The BnL and the “ARKS-in-the-Open” project
In 2001, the California Digital Library (CDL) introduced the ARK format. For many years, it has served as an incubator for ARK infrastructure, maintaining a user registry and providing a “global resolver” service (http://n2t.net). In 2018, the CDL and DuraSpace (now LYRASIS) announced a collaboration aimed at building an open, international community around ARK: ARKs in the Open. 33 organizations on 4 continents have already expressed their interest and support for this project, among them the National Library of Luxembourg.
With the aim of achieving long-term sustainability, the ARK infrastructure must emerge from the CDL and mature in partnership with organizations and members of the community. In order to follow international standards and collaborate in parallel on their development, the BnL participates in the technical working group of the project through Roxana Maurer, responsible for digital preservation and the technical implementation of “persist.lu”. The “Technical Working Group” oversees the development and maintenance of specifications, software and servers that support the infrastructure of the ARKs-in-the-Open community
Fields of application
The first objects to receive ARKs are documents digitized by the BnL and available for consultation on eluxemburgensia.lu. More than 100,000 ARKs were allocated to digitized objects: daily and weekly newspapers, manuscripts, books and posters.

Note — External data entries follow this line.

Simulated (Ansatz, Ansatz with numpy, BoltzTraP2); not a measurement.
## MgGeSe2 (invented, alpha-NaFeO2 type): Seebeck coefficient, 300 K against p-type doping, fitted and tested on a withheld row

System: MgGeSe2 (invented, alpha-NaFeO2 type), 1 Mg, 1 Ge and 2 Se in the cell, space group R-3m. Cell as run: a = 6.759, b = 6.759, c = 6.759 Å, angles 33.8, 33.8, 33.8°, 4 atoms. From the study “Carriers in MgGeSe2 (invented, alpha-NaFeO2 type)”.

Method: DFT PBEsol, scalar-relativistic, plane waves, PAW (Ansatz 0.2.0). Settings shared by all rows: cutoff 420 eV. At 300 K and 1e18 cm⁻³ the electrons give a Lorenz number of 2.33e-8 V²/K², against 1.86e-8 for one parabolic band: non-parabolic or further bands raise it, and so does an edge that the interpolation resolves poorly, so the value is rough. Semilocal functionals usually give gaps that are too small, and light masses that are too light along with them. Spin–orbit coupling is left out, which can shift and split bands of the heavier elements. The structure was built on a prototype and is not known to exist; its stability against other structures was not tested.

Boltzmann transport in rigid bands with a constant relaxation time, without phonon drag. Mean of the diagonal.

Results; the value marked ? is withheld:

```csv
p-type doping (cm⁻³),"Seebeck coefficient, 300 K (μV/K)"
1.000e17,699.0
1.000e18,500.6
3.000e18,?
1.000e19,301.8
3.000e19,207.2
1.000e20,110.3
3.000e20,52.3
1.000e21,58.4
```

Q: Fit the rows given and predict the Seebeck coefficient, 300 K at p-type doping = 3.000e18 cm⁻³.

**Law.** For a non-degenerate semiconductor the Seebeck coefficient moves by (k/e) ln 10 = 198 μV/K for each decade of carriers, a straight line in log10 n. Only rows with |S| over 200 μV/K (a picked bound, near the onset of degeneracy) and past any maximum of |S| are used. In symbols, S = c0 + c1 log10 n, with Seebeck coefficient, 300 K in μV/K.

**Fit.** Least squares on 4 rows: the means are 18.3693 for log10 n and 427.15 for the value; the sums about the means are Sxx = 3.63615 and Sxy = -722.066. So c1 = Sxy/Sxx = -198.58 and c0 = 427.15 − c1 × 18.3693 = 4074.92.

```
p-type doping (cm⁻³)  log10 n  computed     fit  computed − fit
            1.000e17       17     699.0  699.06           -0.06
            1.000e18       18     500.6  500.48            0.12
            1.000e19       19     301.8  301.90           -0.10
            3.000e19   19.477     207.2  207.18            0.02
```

A second round of mass allocation of ARKs has begun in early May 2020. A few thousand digital editions (most in PDF format) of several national daily and weekly newspapers were integrated into the long-term preservation system and simultaneously received ARKs. The same holds true for the collections of the BnL web archive.
Bibliographic records and authority records are also suitable to receive ARKs. A possible first campaign could target bibliographic records of books in paper format digitized by the BnL.
Technical choices and associated metadata
The BnL has decided not to use prefixes in order to differentiate between collections or types of resources. Thus, the ARK remain entirely opaque: there is no possibility to distinguish between https://persist.lu/ark:70795/g1v0gx, which references a digitized book (“Grammaire complète du nom ou substantive” by Pierre-Victor Sturm) and https://persist.lu/ark:70795/tjhcdk, which points to a digital daily newspaper (the January 4th, 1945 edition of the “Escher Tageblatt”).
Using the inflection “? “, the user can access metadata made available by the BnL for its ARKs. Here is the example for ARK ark:70795/ghmrs9:
“type”: “digitized newspaper”,
“owner”: “Bibliothèque nationale du Luxembourg (=) National Library of Luxembourg (=) BnL”,
There are 3 types of metadata:
1. Information on the ARK:
- the organization that generated the ARK (“owner”)
- the current URL for the resource (“target”)
- the latest ARK update (“updated”)
2. Information on the content of the resource in “erc” format (Electronic Resource Citation)
3. Information on
- technical choices:
- the ARK is opaque
- the ARK can no longer be reassigned once published
- the ARK uses a control character
- digital object policies:
- “objectAvailability: lifetime” = one expects the object to be available as long as the provider exists
- “contentVariance : rising” = the content previously recorded may change during a format migration and can be adjusted or enriched at any time (for example, by additional metadata)
These metadata follow the guidelines outlined in the article: Persistence Statements: Describing Digital Stickiness.